This invention relates to cable transmission systems.
More particularly, the present invention relates to connectors of the type normally used to connect coaxial cable to devices within a cable transmission system.
In a further and more specific aspect, the instant invention concerns improvements for securing a connector to a coaxial cable.
Cable transmission systems for the transfer of signals between devices are well-known. Exemplary systems are cable antennae television (CATV) and local area networks (LAN). Generally included are remotely located primary devices such as a central computer and terminals in a LAN system, or an antennae and receiver sets in a CATV system. Intermediate the primary devices, the typical system may also include various auxiliary devices, such as couplers, directional taps, and amplifiers.
Coaxial cable provides signal communication among several devices in a system. Commercially available coaxial cable includes a center conductor and an outer conductor separated and insulated by a dielectric and encased in a protective jacket. The conductive elements are commonly fabricated of metal, such as copper or aluminum. Polyethylene and polyvinyl chloride (PVC) are usually materials for the non-conductive components.
Characteristically, the center conductor is a solid wire which is coaxially carried with in the cylindrical dielectric. The outer conductor includes two elements, a foil sheath encasing the dielectric and a pliant wire braid woven above the foil sheath. The tubular protective jacket x snugly embraces the wire braid. Numerous connectors are used throughout a typical cable transmission system. A connector, for example, is interposed between each of the several devices and the respective cable. One end of a connector is mechanically and electrically securable to the cable end, while the other end is especially adapted for attachment to the device.
Conventional means for securing the cable includes a pair of coaxial tubular member extending from the body of the connector. The outer tubular member is a relatively thin-walled structure of uniform thickness defined by inside and outside surfaces which are sections of concentric right cylinders. The inner tubular member is similarly structured. Gripping means, such as annular ridges, are usually formed on the outside surface of the inner tubular member. Gripping means on the inside surface of the outer tubular member is also known.
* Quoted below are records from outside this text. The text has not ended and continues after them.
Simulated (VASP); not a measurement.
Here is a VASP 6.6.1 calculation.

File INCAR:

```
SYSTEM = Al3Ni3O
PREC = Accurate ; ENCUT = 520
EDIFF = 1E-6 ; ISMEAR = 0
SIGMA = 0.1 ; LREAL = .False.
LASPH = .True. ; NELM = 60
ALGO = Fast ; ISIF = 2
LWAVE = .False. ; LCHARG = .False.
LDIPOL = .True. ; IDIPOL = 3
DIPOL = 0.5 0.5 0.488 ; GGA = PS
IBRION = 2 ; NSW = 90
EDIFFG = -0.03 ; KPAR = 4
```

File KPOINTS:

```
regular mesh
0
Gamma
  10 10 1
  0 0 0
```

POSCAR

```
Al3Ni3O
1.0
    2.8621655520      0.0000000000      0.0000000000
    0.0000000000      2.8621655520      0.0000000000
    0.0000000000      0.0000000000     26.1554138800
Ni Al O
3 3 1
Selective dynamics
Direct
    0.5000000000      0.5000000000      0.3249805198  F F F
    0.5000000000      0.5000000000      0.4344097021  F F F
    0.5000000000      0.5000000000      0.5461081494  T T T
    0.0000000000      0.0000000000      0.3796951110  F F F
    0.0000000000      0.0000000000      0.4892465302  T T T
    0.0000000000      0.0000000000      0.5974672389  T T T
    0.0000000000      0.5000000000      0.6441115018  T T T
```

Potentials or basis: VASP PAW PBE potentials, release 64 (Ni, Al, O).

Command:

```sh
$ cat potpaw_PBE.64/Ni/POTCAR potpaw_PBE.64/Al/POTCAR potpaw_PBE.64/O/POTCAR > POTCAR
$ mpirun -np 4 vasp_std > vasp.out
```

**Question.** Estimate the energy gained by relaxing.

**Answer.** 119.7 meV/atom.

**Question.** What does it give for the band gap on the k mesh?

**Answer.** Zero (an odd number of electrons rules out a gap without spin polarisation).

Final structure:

During assembly, the end of the cable is inserted into the outer tubular member while simultaneously the inner tubular member is forced between the dielectric and the outer conductor. Subsequently, the outer tubular member is compressed, captivating the jacket and the outer conductor between the tubular members and embedding the gripping means into the adjacent portion of the cable. Generally, a hexagonal crimping tool is utilized to apply a compression force to the outer tubular member, deforming in to a predetermined configuration and measurement.
There are several inherent problems using a connector of this sort. First, the hexagonal crimping tool does not apply a uniform compression force on the outer tubular member. Rather, the hexagonal crimp leaves several uncompressed or partially compressed zones between the outer tubular member and the jacket of the coaxial cable. These zones are possible avenues of moisture infiltration, and are weak areas in the connection. Infiltrated moisture may eventually contact the braided shields and degrade the signal transmission performance of the connector.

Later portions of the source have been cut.